NOTE: This article was written on behalf of the Michigan Tenth Amendment Center by Kenneth Lloyd.
At a time when the American people are having their liberty trampled upon and discarded by perhaps the most rule-breaking president in American history, it is encouraging to see that nullification movement is showing signs of success. Although Michigan may be lagging behind, this phenomenon is gaining momentum in state legislatures across the country. We must follow in their footsteps if we are to preserve freedom, and smack down Obama’s unconstitutional schemes.
Despite the fact that some of the people who oppose the notions of independence and decentralized power like to describe proponents of nullification as being radical, extreme or fringe, America’s Founding Fathers considered it to be a valuable tool for the people to use to protect themselves from federal government tyranny. One of those Founding Fathers was the “Father of the Constitution” James Madison. In Federalist #46, James Madison wrote: “… should an unwarrantable measure of the federal government be unpopular in particular States… refusal to co-operate with the officers of the Union… would present obstructions which the federal government would hardly be willing to encounter.”
Madison was saying that, when the federal government acts in an unconstitutional manner, refusal on the part of the governments of the several states to cooperate with that violation would effectively thwart to evil impact that the violation would have on the liberties of the people. One would only have to observe the way Congressional Republican leaders like U.S. House Speaker John Boehner and U.S. Senate Majority Leader Mitch McConnell work alongside Pres. Obama to destroy our rights to come to the conclusion that we cannot continue to count on the idea that voting for either side in federal elections will help to restore and protect our liberty. Instead of voting for the red team or the blue team, we should take Thomas Jefferson’s advice. He called nullification ‘the rightful remedy.’ It is past time to take this remedy and run with it.

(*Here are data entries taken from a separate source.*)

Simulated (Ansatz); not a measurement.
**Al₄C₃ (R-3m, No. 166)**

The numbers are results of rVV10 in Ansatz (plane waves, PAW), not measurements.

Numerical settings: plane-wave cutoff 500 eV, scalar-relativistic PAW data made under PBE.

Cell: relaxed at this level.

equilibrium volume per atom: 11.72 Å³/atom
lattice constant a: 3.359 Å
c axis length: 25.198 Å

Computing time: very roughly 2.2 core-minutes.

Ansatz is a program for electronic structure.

The nullification approach to fighting federal tyranny advocated by the Tenth Amendment Center is based on a legal doctrine known as the anti-commandeering doctrine. One of the first U.S. Supreme Court cases that helped to establish the anti-commandeering rule was Prigg v. Pennsylvania. In that case, Justice Joseph Story held that it was illegal for the federal government to force of the states to help implement and execute the Fugitive Slave Act of 1790. He stated the following:
It might well be an unconstitutional exercise of the power of interpretation, to insist that the states are bound to provide means to carry into effect the duties of the national government, nowhere delegated or entrusted to them by the Constitution
In Arizona, voters approved Prop. 122 last year that follows the advice laid out by James Madison and in the Prigg v. Pennsylvania ruling. The proposal gives the Arizona state government the power to “pass referendums, bills or use other legal means to end cooperation with unconstitutional federal acts.” It essentially put the anti-commandeering doctrine into the Arizona state constitution, giving additional credibility and notoriety to the idea. What has resulted has been an avalanche of bills in the state of Arizona that have challenged the antiquated notion of federal supremacy like never before.
During this year’s legislative session, we have seen bills emerge in Arizona that would thwart unlawful federal executive orders, block Obamacare enforcement, nullify Common Core, block all unlawful federal rules and regulations, stop EPA mandates and nullify federal gun control. These bills are moving through committee assignments quickly and receiving affirmative votes in their legislative chambers. Putting the anti-commandeering doctrine into the state constitution has stifled critics, and helped these important bills to gain traction. Other states are following in Arizona’s heroic footsteps as well.
In Oklahoma, there is a proposed amendment to their state constitution that would “establish that the ‘state may exercise its sovereign authority to restrict the actions of its personnel and the use of its financial resources to purposes that are inconsistent with the Constitution’”. In Texas, House Bill 1751 was introduced by Texas State Representative David Simpson (R – Longview) to create a formal process allowing Texans to cut off financial support to the federal government when they act in an unconstitutional manner. It would also empower the Texas legislature with the authority to “interpose itself between the federal government and persons in this state to oppose the federal government in the execution and enforcement of federal law.” A similar measure introduced in North Dakota was even approved by the state House demonstrating the growing momentum behind this idea.
Michigan legislators desperately needs to follow in the footsteps of these trailblazing states. Freedom activists must demand that their legislators introduce a bill or propose a Constitutional amendment to re-affirm the validity of the anti-commandeering doctrine similar to Arizona Prop. 122. This would allow We the People of Michigan to exercise our right under this provision by amending our state’s constitution to include a provision that would “establish that the ‘state may exercise its sovereign authority to restrict the actions of its personnel and the use of its financial resources to purposes that are inconsistent with the [U.S.] Constitution’’. By reclaiming our state sovereignty, we can preserve our liberty for future generations. However, it won’t happen without your help. Get on the horn with your state legislators, and demand that they uphold their oath to the Constitution.